Elizabeth Spann Craig said...

Um. Well, that's not my strong suit. I get editorial help with that. It's always a big mess.

Elizabeth
Mystery Writing is Murder

Lori said...

Hi Alan, great topic! I've found that, for me, it's crucial that I firmly develop the timeline in the first draft (though I struggle with this). Writing in new scenes in your second or third draft requires that you place them correctly, because if you have a flawed timeline to begin with, you are in deep water. I like your calendaring idea -- that gives a structured approach. I wish I had a whiz-bang suggestion for crafting timeframe, but I don't. Looking forward to what others suggest...

Sue Ann Jaffarian said...

This was something I had to learn quickly. Here's what works for me:

1) before writing, determine what year, month and day it is and set the starting date.
2) download a calendar of that month and the month following, if needed, with big enough blocks to write in. Write in any significant holidays first.
3) Immediately put on calendar the first scene and continue jotting on calendar as the days move by in your manuscript, noting holidays, weekends, etc.
4) I do the same for hours in the day if the day is jammed with action. I block the action off in hour by hour increments, and often use time setters like the protagonist listening to the 11 pm news, etc. Also remember to be realistic about how much time it takes characters to do something. If it takes 2 hours to get across town in traffic, then it must take your character that long, too.

I also keep notes on timelines for past books to track the time lapse between books. My books come out every year, but the timelines aren't always 12 months apart, sometimes more, sometimes less.

This works for me. Hope it gives you some ideas.

Margot Kinberg said...

I like your question, Alan! I agree 100% that a timeline can be a big challenge. What I do is outline what I'm writing, and then break it down by month, then by week and set weekly goals. I find that setting daily goals is too stressful, since things crop up so often that can mess up a day. I know that's not a very detailed answer, but it helps me.

Elspeth Antonelli said...

I get very logical. I'll make an outline saying Day 1 and put down in point form the main events. Then Day 2, etc. Yes, it's uncreative. But it has kept me sane more than once.

Elspeth

Alan Orloff said...

Elizabeth - You seem so organized; I find it hard to believe.
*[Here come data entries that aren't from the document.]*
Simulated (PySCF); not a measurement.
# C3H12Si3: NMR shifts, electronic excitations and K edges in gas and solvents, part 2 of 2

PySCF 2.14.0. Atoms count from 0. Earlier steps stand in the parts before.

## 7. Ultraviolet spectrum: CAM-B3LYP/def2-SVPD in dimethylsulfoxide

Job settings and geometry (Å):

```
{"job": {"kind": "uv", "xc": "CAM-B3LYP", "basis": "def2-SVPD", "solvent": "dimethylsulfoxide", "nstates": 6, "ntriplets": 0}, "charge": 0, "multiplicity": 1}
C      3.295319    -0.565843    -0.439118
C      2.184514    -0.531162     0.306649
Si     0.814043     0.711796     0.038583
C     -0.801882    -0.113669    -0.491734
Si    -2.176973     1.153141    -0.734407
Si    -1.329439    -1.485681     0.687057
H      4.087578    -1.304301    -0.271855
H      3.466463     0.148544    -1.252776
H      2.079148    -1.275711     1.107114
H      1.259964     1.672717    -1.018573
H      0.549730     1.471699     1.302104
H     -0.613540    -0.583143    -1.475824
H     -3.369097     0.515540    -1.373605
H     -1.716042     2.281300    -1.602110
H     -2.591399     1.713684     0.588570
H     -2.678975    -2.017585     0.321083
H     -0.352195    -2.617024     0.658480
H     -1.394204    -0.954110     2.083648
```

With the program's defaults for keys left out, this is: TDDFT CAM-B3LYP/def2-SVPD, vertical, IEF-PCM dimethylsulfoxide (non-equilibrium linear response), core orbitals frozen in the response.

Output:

Lori - "Deep water" is a very kind term for where I find myself sometimes.

Sue Ann - I should have asked you this question years ago--this is going up on my wall! I tried something like this once, but I seemed to wander a bit...

Margot - When I write, I do set daily goals, and when I miss, I try to make sure I hit the weekly goals. Kind of like what you do, it sounds like.

Elspeth - Logic? Logic? What does logic have to do with writing?

Galen Kindley--Author said...

I guess I’ve been lucky so far…or my plots (like me) pretty simple. I’ve not notice a timeline problem, nor had an editor or reader call me on a timeline violation. So, lucky pretty much describes me. However, now that I know it CAN be screwed up…you can bet I will screw it up. Sigh.

Best Regards, Galen

Imagineering Fiction Blog

Levi Montgomery said...

In the rare case where a "mental timeline" is not going to do the job, I create one using a spreadsheet. Any decent program will let you autofill a column with dates, by year, month, day, hour, minute, whatever module you need. Adda another column for each character who needs to be tracked, or each object that might get passed around, or the state of the tides, the phase of the moon, age of the dog, whether the things in Bad Guy's refrigerator can still be eaten...

Alan Orloff said...

Galen - You can't fool me. I don't think "simple' describes any part of you.

Levi - Spreadsheets! Of course. Why didn't the engineer in me think of that? I'm slipping...
Seems like a good way to keep track of a whole host of characters and their events. Hmm, maybe I can even graph something.

Paul Lamb said...

The novel I'm working on is not so time dependent. It takes place over the course of a year, so I don't have a lot of time cues in it. I recently decided to put in some references to the weather (since it does drive one small plot point), and before I could do that I had to figure out in which months of the year each chapter transpired. I anchored myself with the last chapter (since it does end in a certain month) and then worked my way backward through each chapter. Now I'm going forward again, rewriting to put in whatever weather/seasonal references I think are helpful.

Nonfiction writer Sue Hubbell kept bees for many years in the Missouri Ozarks. She was especially busy when it was time to collect honey, and when she reviewed her notes after that season was over, she found that she had worked 34 days that month on her bees. That's devotion.